Superstar, according to Merriam-Webster Online:
* Function: noun * Date: 1924
1 : a star (as in sports or the movies) who is considered extremely talented, has great public appeal, and can usually command a high salary 2 : one that is very prominent or is a prime attraction
When the Dany Heatley trade to San Jose was finally completed over the weekend, a number of sports news services identified Heatley as being a superstar.
A superstar? Really? Sure, only two other NHL players have scored more goals since the lockout than Heatley, but does he meet all the qualifications required in order to wear the superstar crown?
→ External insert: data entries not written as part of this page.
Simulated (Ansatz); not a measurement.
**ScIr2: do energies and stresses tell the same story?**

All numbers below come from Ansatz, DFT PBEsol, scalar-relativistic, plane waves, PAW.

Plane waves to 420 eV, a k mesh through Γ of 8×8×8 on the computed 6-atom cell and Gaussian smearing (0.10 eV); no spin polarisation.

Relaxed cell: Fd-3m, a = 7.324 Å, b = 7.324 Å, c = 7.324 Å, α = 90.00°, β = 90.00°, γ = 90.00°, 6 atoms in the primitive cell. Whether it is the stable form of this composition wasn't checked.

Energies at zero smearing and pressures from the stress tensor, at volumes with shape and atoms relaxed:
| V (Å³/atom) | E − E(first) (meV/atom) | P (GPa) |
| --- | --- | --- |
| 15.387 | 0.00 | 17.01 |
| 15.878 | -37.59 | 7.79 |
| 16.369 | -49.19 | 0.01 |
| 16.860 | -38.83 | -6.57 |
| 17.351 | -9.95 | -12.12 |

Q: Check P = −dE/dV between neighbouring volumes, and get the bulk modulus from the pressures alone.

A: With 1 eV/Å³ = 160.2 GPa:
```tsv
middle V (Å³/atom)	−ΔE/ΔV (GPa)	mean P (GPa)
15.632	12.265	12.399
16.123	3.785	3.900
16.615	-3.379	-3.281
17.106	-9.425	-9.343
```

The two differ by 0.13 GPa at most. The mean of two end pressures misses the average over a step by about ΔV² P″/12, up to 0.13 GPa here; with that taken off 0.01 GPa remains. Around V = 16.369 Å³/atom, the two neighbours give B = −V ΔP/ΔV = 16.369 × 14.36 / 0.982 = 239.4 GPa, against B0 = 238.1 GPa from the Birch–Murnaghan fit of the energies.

From my vantage point, a superstar in any milieu transcends their surroundings. In other words, even your dear Aunt Gertie that doesn’t like sports knows who, say, Alexander Ovechkin is, and probably has an opinion about him. Don’t get her going on the hot stick celebration.
Following that line of thinking, I propose that there are currently only two NHL players that are bigger than the sport.
Alexander Ovechkin and Sidney Crosby. The ying and the yang. The Beatles and the Stones. Mario Lemieux and Wayne Gretzky.
Evgeni Malkin should be considered, if only because his on-ice talents are so immense, and only getting stronger, but I haven’t seen any tangible evidence that supports his inclusion into the select club of superstars. If on-ice talent were the only yardstick being applied, then Pavel Datsyuk or Ilya Kovalchuk, and maybe Dany Heatley, would have to be included.
Where these gentlemen fall short for serious consideration of being called a superstar is this section of the definition:
has great public appeal
Keep-in-mind every individual franchise has a player or two that is held very close to the bosom of the local fanbase, and as such, their respective values are usually inflated. For instance, Rick Nash of the Columbus Blue Jackets can be one of the most exciting players in the league today. His YouTube-ready goals, where he dekes through half the team, and some of the guys up in the press box, are a beauty to behold, and understandably, the faithful in Ohio would clamour that Nash is a superstar.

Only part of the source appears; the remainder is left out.